Tata Motors stock tanks on JLR worries

Range Rover Evoque cars are on display at a car dealer in Berlin


Shares of Tata Motors, India’s biggest automobile manufacturer, crashed more than 13 per cent on the BSE in intra-day trading on Friday as news of UK’s exit from the European Union spooked investors.

Jaguar Land Rover, Britain’s biggest carmaker, which generates more than 90 per cent of the profits for the Mumbai-based company, had warned that its profits could drop by £1 billion by the end of this decade, if the UK leaves the EU.

The two British brands sold almost a quarter of its total output of more than 520,000 units in Europe last year, which made JLR one of the biggest automobile exporters from the UK, and Europe the single biggest market for the two brands.

With the exit of UK, EU might impose new tariffs on vehicles made outside its boundaries, which would make JLR cars less competitive than rivals Mercedes-Benz, BMW and Audi.

The possibility of a decline in pre-tax profits by 2020 arises if Britain returned to the World Trade Organization rules for trade with Europe, which meant 10 per cent tariff on exports and about four per cent tariff on components. Last year, the two brands posted a pre-tax profit of £1.6 billion on revenues of £22.2 billion.

Jaguar Land Rover, however, said it would be business as usual. “We respect the views of the British people and in line with all other businesses, Jaguar Land Rover will manage the long-term impact and implications of this decision: Nothing will change for us, or the automotive industry, overnight. Europe is a key strategic market for our business, comprising 20 per cent of global sales, and we remain absolutely committed to our customers in the EU,” it said in a statement.
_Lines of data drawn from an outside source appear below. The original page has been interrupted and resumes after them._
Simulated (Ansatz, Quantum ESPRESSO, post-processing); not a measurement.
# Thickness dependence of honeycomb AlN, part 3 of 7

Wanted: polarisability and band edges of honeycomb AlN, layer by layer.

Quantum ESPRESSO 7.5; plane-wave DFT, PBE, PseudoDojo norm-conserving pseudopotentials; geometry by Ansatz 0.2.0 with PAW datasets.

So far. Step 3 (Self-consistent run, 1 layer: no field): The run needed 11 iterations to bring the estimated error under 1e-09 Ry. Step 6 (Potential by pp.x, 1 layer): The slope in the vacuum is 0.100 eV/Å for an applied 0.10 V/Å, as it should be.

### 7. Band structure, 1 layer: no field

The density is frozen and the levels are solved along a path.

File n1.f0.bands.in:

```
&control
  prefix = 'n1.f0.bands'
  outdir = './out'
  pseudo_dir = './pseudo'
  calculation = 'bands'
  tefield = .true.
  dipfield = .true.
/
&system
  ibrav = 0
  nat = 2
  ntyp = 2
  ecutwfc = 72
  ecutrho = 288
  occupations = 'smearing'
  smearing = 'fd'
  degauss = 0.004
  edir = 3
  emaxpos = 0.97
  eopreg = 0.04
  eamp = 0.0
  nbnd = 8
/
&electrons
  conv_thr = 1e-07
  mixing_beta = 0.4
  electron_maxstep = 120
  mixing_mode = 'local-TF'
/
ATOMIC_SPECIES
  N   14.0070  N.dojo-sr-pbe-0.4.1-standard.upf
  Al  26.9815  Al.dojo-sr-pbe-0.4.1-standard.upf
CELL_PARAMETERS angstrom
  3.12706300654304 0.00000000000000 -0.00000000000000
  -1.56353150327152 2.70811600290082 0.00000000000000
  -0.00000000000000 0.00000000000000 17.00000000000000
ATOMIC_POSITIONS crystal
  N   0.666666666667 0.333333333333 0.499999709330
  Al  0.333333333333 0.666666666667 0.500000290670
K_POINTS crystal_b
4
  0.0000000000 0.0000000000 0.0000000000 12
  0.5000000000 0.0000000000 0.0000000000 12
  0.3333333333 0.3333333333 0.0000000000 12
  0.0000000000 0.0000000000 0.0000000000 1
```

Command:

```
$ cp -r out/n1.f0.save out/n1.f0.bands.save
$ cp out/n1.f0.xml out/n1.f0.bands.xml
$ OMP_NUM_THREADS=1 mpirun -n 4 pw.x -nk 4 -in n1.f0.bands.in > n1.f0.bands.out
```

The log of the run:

However, not everyone agrees that vehicle makers could become the biggest losers in this referendum.

Mahantesh Sabarad, deputy head of research, SBI Cap Securities, said, “JLR will be a big beneficiary in term of cost. China imports from the UK in pounds and the depreciation in the value of the renminbi against the pound will be favourable, making JLR products cheaper. Logic tells me that JLR will be a huge beneficiary of all incentives that will be provided by the UK government as they will not allow the automobile industry, which is the largest employer, to suffer.”

Experts said it would take at least three years for new tax barriers to kick in, by which time the UK would be in a position to formulate incentivising strategies for the automobile industry.

The JLR statement said: “There will be a significant negotiating period, and we look forward to understanding more about that, as details emerge. We look forward to working with the British government and the automotive sector to ensure that the UK’s automotive industry remains as competitive as ever, and that negotiations between the UK government and the EU will continue to recognise the importance of car manufacturing to the UK and European economies.”

JLR is building in Slovakia an assembly plant that can make 300,000 units a year.

The unit, right in the middle of the EU, would reduce tariff barriers to some extent. This new £1-billion plant was expected to come on stream in 2018, coinciding with the tax impositions.

To further reduce dependence on the UK, JLR, which already has three operational assembly plants (China, Brazil and India) outside its home market, is also in the process of starting assembly operations in Austria through the contract manufacturing route.